Of the BVI Economy

Dr Michael O’Neal’s book Slavery, Smallholding and Tourism: Social Transformation in the British Virgin Islands was published this year by Louisiana law publishing company Quid Pro Books as a part of its Classic Dissertation Series. During his launch of the book at Island Services in Pasea, Dr O’Neal remarked that the publishing house was interested in his dissertation “because of the substantial use of court records with respect to the plantation era.”

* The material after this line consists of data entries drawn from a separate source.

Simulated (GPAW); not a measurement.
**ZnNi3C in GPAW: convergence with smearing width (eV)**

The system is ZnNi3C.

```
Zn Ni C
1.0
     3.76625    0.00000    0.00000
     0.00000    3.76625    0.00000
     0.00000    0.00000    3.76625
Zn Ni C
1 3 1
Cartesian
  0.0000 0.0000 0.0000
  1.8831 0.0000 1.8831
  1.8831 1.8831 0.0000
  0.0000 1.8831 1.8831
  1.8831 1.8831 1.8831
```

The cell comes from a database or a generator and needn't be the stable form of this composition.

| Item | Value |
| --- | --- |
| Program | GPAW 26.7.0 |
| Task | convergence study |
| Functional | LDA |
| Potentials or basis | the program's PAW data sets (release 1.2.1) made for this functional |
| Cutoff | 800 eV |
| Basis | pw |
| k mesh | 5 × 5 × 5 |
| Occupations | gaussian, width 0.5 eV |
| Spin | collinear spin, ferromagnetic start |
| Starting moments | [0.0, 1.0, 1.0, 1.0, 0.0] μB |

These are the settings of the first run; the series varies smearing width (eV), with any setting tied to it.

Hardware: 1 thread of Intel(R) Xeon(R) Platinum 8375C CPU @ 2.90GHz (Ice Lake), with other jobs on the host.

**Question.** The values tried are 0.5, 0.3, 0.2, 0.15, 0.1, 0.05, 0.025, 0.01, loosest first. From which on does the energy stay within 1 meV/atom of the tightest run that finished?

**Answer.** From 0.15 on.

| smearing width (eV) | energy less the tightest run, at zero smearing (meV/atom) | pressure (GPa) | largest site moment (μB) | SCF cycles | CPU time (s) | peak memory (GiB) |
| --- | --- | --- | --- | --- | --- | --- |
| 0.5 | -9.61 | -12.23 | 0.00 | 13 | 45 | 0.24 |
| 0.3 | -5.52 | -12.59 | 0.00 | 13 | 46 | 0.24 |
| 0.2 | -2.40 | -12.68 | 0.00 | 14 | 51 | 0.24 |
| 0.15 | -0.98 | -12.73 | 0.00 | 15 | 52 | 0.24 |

The book is valuable not only for the court records but also for its insightful coverage of several transformative periods in the BVI—the plantation era, the post-emancipation era and the beginnings of a tourism-based economy. Though published this year, Dr O’Neal’s dissertation was written in 1983, one year before the passage of the International Business Companies Act of 1984, so the final section of the book serves as a snapshot of the territory when it was on the cusp of prosperity resulting from the boom of the financial services sector in the BVI.

 

The most striking contribution to this snapshot comes from Chapter five of the book: “Perceptions of Tourism and Development.” This chapter includes transcripts of proceedings from a symposium held in 1982 with the topic of “Social Change: Implications for the British Virgin Islands.” The symposium, Dr O’Neal writes, was part of his doctoral internship, and “affords perspicuous insight into British Virgin Islanders’ perceptions about their existential circumstances” (p.97). Highlights from the transcript include McWelling Todman’s account of the years leading up to 1982—a history that puts the state of affairs at that time into perspective with relation to tourism development and truly shows the BVI’s economic climate as being concerned mostly with tourism and only briefly mentioning (within the context of the length of the monologue) “foreign exchange contracts” and “Trust Companies” (p.102, 103).  In a recent interview with VIPY, Dr O’Neal said, “The 1982 symposium provided a forum (probably the first of its kind at the time) in which a convocation of academics, technocrats and policy-makers, comprising both BVIslanders and invited guests, gathered to discuss the perceived social impacts that had been concomitant with the dramatic social changes which had occurred in the BVI.”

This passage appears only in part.